Lesson: Matthew 22:34-46
Jesus has just “silenced the Sadducees,” and so the Pharisees decide to take him on. They send a lawyer to test him. As you might expect, the lawyer chooses to test Jesus on a point of legal interpretation. In my experience, legal interpretation isn’t just for lawyers. In fact, it seems to come naturally to people, starting at a very early age. Take the rule, “You may not watch TV until your homework is done.” I have seen virtually every word of that rule subjected to intense scrutiny. Is “you” a singular or a plural pronoun? If you are finished with your homework, may you watch TV, even though your sister is still working on hers at the dining room table, a mere eight feet away? Does “homework” mean only the homework due tomorrow, or 2 or 3 days from now? If you’re supposed to finish a novel in three weeks, how much of that is your “homework” tonight? Does it count as “watching” if you didn’t get to choose the program? And perhaps most important, is there a penalty for watching TV before your homework is done?
And so the Pharisee lawyer asks Jesus, “Which commandment in the law is the greatest?” Jesus answers: The greatest and first, from Deuteronomy, is “You shall love the Lord your God with all your heart, and soul, and might.” The second, which he says is like it, is from Leviticus: “You shall love your neighbor as yourself.” Then, Jesus challenges the lawyer to re-interpret the whole body of Jewish law. “On these two commandments,” he says, “hang all the law and the prophets.”

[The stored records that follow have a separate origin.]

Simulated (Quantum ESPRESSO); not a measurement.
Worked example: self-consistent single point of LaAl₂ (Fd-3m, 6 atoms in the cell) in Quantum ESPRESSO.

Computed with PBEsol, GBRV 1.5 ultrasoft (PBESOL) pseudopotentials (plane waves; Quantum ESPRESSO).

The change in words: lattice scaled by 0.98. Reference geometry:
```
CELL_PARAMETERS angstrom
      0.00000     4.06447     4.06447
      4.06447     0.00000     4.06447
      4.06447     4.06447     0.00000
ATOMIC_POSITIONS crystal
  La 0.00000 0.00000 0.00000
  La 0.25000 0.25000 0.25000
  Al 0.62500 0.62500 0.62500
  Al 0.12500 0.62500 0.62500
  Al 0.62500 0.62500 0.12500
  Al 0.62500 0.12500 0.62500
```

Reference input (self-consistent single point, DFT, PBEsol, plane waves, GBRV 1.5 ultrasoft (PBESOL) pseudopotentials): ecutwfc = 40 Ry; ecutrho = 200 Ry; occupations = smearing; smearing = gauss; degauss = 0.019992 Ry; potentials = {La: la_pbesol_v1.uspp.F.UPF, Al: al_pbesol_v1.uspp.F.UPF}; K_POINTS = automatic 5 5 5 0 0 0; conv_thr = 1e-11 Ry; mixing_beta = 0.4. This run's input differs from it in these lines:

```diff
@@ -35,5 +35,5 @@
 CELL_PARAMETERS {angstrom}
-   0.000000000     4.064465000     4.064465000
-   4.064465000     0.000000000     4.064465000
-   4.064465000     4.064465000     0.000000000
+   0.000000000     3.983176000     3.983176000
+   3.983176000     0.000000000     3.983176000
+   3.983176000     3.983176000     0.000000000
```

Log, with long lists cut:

Now, Jesus’ words are clear enough. The Reformer, John Knox, is said to have declared, “The Word of God is plain in itself.” With all due respect to John Knox, especially given this coming Sunday is Reformation Sunday, when it comes to both Scripture and the law, I tend to agree with Supreme Court Justice Felix Frankfurter, who said, “The notion that because the words of a statute are plain, its meaning is also plain, is merely pernicious oversimplification.”
When we hear the command to love, what many of us experience is something like, “I know I should love.” But we can’t just decide to love, and we can’t even be persuaded to love with the best, most convincing arguments. Sure, it’s easy enough to love someone who is just naturally lovable. But the problem is that none of us is lovable all the time. And some people, it seems, aren’t ever very lovable. Certainly, we can attempt to treat all people fairly. We can treat people with justice, because as Cornell West put it, “Justice is what love looks like in public.” But Jesus quoted Leviticus, not Micah; he used the word “love,” not “justice.”
On the Sunday before All Saints, it’s helpful for me to remember that many of the heroes of our faith figured out that it’s by allowing ourselves the experience of being deeply and completely and unconditionally loved by God that we are empowered to love others. People like Mother Teresa, Desmond Tutu and Martin Luther King Jr. realized that if God deems someone lovable, including ourselves, then who are we to disagree? Who are we to presume that someone who is worthy of God’s love is not worthy of our love?
It’s also helpful for me to remember a quotation – I don’t know the original source and it’s practically a meme at this point but it’s absolutely true: “People are hard to hate up close. Move closer.”
This past summer, protesters showed up at a church in San Francisco that I often attend when I’m not preaching elsewhere. After posing as visitors and disrupting Bible study before worship, the protesters grouped together outside and began shouting random homophobic epithets with an amplified mic at the people gathering for worship. I was there, and it felt menacing, especially because confrontations in our country too often turn violent. It felt like a violation; a disruption of what should have been preparation for worship. The pastor was on vacation, but the associate pastor handled the situation with grace.
A few weeks later, the pastor met with some of the protestors. She was able to tell them that while she trusted that they came to protest because they love Jesus, they weren’t communicating the love of Jesus to the congregation. They frightened people. She listened to their stories, and it became apparent why they had such a black-and-white, heaven-and-hell based theology. She didn’t agree with it, but she understood why it felt safer to them. She hoped they understood her congregation a bit better, as well. She probably didn’t change their minds. But she communicated the love of Jesus to them. She moved closer.
It’s by allowing ourselves the experience of being deeply and completely and unconditionally loved by God that we are empowered to love others. And then, move closer.